Plates forming the earth’s crust do not always creep quietly past each other, of course. In 1906 they clashed violently, and the result was California’s worst natural disaster, the San Francisco earthquake. Point Reyes was shoved 16.4 feet to the northwest. A cow barn, located near the park rangers’ headquarters, was ripped in two. A corner of the barn stayed on the foundation and the rest was carried sixteen feet away.
Rangers at Point Reyes National Seashore encourage visitors to take a close look at the San Andreas. You can watch the seismograph, which constantly measures the earth’s quivers, or take the self-guided Earthquake Trail (a memorable nature trail). One sees creeks and fences that were rearranged by the 1906 quake and the spot where, a colorful legend has it, an unfortunate cow was swallowed up by the heaving earth, leaving only her tail waving above ground.
Along with the earthquake-displaced land, the ocean is an overwhelming presence here. Pt. Reyes is bounded on three sides by more than 50 miles of bay and ocean frontage. The point, described as hammer-headed--or wing-shaped by the more poetic--literally and figuratively sticks out and stands out from California’s fairly straight-trending coast north of San Francisco.
British explorer Sir Francis Drake is said to have been the first to arrive on these shores in 1579. Long before--and after--European discovery, the native Coast Miwok lived well off the land’s bounty: elk, deer, fish, shellfish, acorns, berries and much more.
Since the 1850s, milk cows have grazed the lush grasses of the peninsula, and such dairy operations continue today. Butter produced here has been particularly prized by San Francisco gourmets.
As early as the 1930s, the National Park Service worked to purchase Pt. Reyes and add it to the park system. The price tag for Depression-mired America was too steep at that time, then World War II interrupted all park plans.
During the post-war housing boom of the 1950s, real estate developers sought to carve up the peninsula into golf courses, residential and commercial parcels. The park service, Marin conservationists, and concerned Californians rallied to the peninsula’s protection. In 1962, President John F. Kennedy signed into law the bill establishing Pt. Reyes National Seashore.

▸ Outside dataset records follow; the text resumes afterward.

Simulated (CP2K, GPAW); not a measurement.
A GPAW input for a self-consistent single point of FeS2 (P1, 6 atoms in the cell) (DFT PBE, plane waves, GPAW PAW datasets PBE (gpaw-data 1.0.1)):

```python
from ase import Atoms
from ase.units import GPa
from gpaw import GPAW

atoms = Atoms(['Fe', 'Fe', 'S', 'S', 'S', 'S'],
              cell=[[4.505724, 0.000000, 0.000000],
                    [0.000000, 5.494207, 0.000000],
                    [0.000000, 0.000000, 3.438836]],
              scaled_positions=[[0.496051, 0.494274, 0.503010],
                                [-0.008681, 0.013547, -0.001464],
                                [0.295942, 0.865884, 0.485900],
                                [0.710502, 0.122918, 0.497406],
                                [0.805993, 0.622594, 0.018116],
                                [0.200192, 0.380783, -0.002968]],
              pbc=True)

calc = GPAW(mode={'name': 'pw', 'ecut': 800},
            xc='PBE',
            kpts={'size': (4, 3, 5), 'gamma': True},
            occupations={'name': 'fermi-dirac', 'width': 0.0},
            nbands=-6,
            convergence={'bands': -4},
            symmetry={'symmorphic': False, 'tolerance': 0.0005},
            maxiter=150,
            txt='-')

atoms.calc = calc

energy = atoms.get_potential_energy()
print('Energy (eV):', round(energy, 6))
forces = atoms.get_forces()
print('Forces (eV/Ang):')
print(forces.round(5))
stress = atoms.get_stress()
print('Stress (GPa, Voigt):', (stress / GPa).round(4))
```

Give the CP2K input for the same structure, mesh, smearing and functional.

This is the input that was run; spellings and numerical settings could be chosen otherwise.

In hindsight, some conservationists believe that the drawn-out preservation process actually benefited Pt. Reyes because in the interim attitudes shifted a bit from parks-as-playgrounds to parks-as-nature preserves. Few roads or recreation facilities were constructed. The area’s three tiny towns--Olema, Pt. Reyes Station, Inverness--have remained very small. San Franciscans have an altogether different attitude toward their wilderness-next-door than, say, Bostonians have toward summer-crowded Cape Cod National Seashore.
Some 24,200 acres of the national seashore’s wildest terrain was designated wilderness in 1985 and named for the late Congressman Phillip Burton. Burton, a longtime San Francisco representative, was a staunch wilderness advocate and accomplished environmental legislator who greatly increased the size and number of America’s wilderness areas.
The weather adds to the wilderness feeling of Pt. Reyes. High winds scour the beaches, and heavy, heavy fogs often blanket the peninsula. While Pt. Reyes is always memorable, it’s not always postcard-pretty. Several drought years, combined with a severe 1995 fire that scorched some 12,000 acres, have left some sections of the national seashore forlorn and unattractive. Yet nature has its way of healing. What was a blackened slope in summer has become an emerald green grassland dotted with a host of wildflowers.
Pt. Reyes is a haven for birds; not surprisingly, it makes Audubon magazine’s “Top Ten National Seashores” list. A diversity of habitats--seashore, forest, chaparral and more--is one reason the bird count exceeds 430 species. Because Pt. Reyes thrusts ten miles into the Pacific, it lures many winter migrants. Limantour and Drake esteros (estuaries) are resting and feeding areas for many species of shorebirds and waterfowl.
Other wildlife-watching opportunities abound. A resident Tule elk herd roams the Tomales Point area. Pt. Reyes Lighthouse is a premier spot for winter whale-watching. Migrating California gray whales swim close by the point.
When hiking, the awesome forces that shaped this land are often evident. You can hike along the earthquake rift zone, tramp along creeks flowing through the peninsula’s fissures, and from the ridges look down at Olema Valley, the 1906 quake’s epicenter.
More than a hundred miles of trail meandering through the 71,000-acre national seashore beckon the hiker to explore wide grasslands, Bishop pine and Douglas fir forest, chaparral-cloaked coastal ridges and windswept beaches. The paths range from easy beach walks and nature hikes to rugged mountain rambles. Some excellent trail camps along, or near, the Coastal Trail suggest a weekend backpacking trip.